DOJ issues 93-count indictment against Backpage over sex ads

Last week, online classified site Backpage.com was suddenly replaced with a warning noting that it had been seized by the FBI. The move was abrupt, but not exactly a surprise for a site that’s been mired in controversy for years.

The Justice Department had previously acknowledged the move, but it’s shedding more light on the 93-count federal indictment. It’s a laundry list of activities for which you definitely don’t want to get busted by the DOJ, including,

Crimes of conspiracy to facilitate prostitution using a facility in interstate or foreign commerce, facilitating prostitution using a facility in interstate or foreign commerce, conspiracy to commit money laundering, concealment money laundering, international promotional money laundering, and transactional money laundering.

Defendants include Michael Lacey, whose home was the subject of the FBI raid, and fellow co-founder James Larkin, both of whom were also the subject of warrants during a 2016 raid on the site’s Dallas headquarters.

Jeff Sessions didn’t mince words on this one.

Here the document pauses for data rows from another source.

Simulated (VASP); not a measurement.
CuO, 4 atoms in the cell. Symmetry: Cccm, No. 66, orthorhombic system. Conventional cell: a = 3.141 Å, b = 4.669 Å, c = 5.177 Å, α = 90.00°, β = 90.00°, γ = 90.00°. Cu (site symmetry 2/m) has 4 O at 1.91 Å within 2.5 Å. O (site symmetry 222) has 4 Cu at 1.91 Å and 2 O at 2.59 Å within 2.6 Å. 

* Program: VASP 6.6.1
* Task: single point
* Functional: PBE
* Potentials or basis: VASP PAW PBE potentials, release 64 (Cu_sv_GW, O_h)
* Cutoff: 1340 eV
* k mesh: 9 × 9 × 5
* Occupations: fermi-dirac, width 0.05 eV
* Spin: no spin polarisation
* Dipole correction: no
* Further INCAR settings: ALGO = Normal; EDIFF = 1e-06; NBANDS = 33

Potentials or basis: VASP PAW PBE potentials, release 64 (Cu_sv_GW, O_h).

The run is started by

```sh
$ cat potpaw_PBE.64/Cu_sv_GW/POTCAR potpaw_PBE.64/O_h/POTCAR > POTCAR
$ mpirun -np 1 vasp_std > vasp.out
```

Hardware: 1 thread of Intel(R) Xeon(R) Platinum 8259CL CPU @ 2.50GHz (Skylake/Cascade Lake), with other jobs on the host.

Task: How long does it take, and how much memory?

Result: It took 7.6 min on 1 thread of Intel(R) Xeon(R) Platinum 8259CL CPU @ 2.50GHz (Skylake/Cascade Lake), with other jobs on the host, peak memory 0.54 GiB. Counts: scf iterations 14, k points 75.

“For far too long, Backpage.com existed as the dominant marketplace for illicit commercial sex, a place where sex traffickers frequently advertised children and adults alike,” the attorney general said in a statement tied to the news. “But this illegality stops right now. Last Friday, the Department of Justice seized Backpage, and it can no longer be used by criminals to promote and facilitate human trafficking.”

The 61-page indictment spells out the offending ads in black and white, adding that “By 2008, if not earlier, the Backpage defendants were aware that the overwhelming majority of the website’s ‘adult’ ads involved prostitution. Nevertheless, the Backpage defendants made a financial decision to continue displaying those ads.”

The filing goes on to explain that the site’s owners wouldn’t delete the offending ads altogether, for fear of being put in the “uncompetitive” position of a Craigslist.

The raid, incidentally, came roughly a week after Craigslist pulled its own personals, for fear of repercussion as Fight Online Sex Trafficking Act (FOSTA) passed both the House and Senate. That bill has been criticized by sex workers and internet rights activists for the onus it puts on sites hosting third-party content.